Warriors Roll On, Blow Away Pilgrims [VIDEO]
SYRACUSE – Wawasee used the wind and some unlikely names to post a very solid 81-51 Northern Lakes Conference boys track win over Plymouth Thursday night at a blustery Warrior Field.
Before the state goes on red alert with this time – 10.51 – in the 100-meter dash by Wawasee’s Clayton Cook, understand there was a 20-mile-per-hour wind blowing directly down the home stretch. While Cook has posted some very fast times this spring and is capable, head coach Scott Lancaster made quick point to note Cook is not quite at an Olympic level. And won’t be any time soon.
“It’s nice to see people can move body parts that fast, wind or not,” laughed Lancaster. “We do that in training, trying to move the body faster. The wind can take you so far, but there is some truth to how fast you can run. Even if it is wind-aided.”

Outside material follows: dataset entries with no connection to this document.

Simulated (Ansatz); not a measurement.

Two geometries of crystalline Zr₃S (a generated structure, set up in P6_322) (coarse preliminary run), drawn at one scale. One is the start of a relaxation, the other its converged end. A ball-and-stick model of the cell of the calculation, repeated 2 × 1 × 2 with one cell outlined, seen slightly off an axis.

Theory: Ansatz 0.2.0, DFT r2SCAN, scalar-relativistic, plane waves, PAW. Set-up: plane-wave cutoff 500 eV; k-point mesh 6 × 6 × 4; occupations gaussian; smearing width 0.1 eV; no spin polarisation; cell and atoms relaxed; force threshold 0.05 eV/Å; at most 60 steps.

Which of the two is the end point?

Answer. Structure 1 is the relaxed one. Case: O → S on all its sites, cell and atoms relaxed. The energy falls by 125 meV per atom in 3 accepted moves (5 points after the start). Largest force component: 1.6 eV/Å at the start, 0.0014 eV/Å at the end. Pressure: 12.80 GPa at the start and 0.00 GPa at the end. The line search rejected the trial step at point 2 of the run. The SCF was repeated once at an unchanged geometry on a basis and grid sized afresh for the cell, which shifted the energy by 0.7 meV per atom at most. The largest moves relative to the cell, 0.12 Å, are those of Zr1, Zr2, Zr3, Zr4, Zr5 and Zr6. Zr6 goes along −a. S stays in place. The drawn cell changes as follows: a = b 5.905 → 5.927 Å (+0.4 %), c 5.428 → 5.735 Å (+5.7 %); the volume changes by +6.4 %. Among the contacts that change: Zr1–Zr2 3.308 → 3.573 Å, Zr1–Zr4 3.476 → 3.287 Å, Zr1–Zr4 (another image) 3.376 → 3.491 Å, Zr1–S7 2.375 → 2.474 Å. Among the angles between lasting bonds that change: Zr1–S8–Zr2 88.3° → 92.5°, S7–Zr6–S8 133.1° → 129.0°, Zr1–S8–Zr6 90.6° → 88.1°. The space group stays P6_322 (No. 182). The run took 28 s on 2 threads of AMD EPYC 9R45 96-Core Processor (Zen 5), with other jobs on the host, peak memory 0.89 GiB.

The wind shouldn’t diminish what Cook and his available teams did put together against a very sound Plymouth team. Missing several keys pieces to the puzzle whether through injury or for a handful on a class trip to Texas for the Super Mileage car showcase, Wawasee managed to have a few step in while the stars still lit up the track.
The Warriors (3-0 NLC) took 12 of the 16 events run Thursday and had a handful of names appear at the top of the lists that normally are not event winners. Jon Walker won the discus with a winning toss of 139’11” and was also fourth in the shot put and third in the pole vault, an event he trained for one day knowing Wawasee’s top two pole vaulters would be unavailable.
Sam Griner was a double winner in the one-mile (5:05.30) and two-mile (11:06.61) races. Griner was surrounded in both races by a convoy of Wawasee runners, and while some of the juniors and seniors could have ran away for better times, the freshman was escorted in by the experienced upperclassmen in a great show of teamwork. Wawasee swept both races convincingly.
Austin Rhodes sent the shot put at 41’10” for his first-ever event win with teammate Hunter Jones landed less than three inches off the mark for second place.
“This meet we were motivated because we lost a lot to the Super Mileage kids racing a car in Texas,” Lancaster said, noting contributors like Austin Yoder and Austin Trowbridge were out on the trip. “With them, we could have put this thing away very early. But that allows us to see people like Jon Walker and Austin Rhodes step in and score us some points. We had several do that for us tonight and that was a good thing to see.”
Cook would post two more individual wins, taking both the 110 hurdles (13.90) and the 300 hurdles (42.21) without much opposition, the 110 more commanding than the 300. JJ Gilmer also added his customary two wins in high jump (5’10”) and long jump (19’06.5″) but was hampered somewhat by the wind and its effects on his aerodynamics. Zach Cockrill ran a very impressive 1:59.59 in the 800, just missing the junior class record by less than a second held by Bill Sohl of 1:59.06 set in 1992.
Wawasee’s 4×100 and 4×800 relay teams both claimed wins, the speedsters at 44.37 and the pacers at 10:14.00.
Relays will be the theme this weekend as Wawasee will be among the many competing at Saturday’s Goshen Relays, a showcase of the who’s who of boys track in northern Indiana. Considering Wawasee will still have the Super Mileage kids in Texas and only a day to recover from the Plymouth meet, Lancaster isn’t expecting his team to exceed standards at the mega-meet. He wants his team ready for the showdown next Thursday with Warsaw and Concord.
“We really want to do well and run against the competition,” started Lancaster. “But, we are going in on one day of rest. We can’t really do a whole lot to prepare. We’ll be sore. We’ll work on some of the relay handoffs for the events we normally don’t run in a normal weekday meet. We’ll just go to Goshen and do what we can and try to stay healthy for the conference meets ahead.”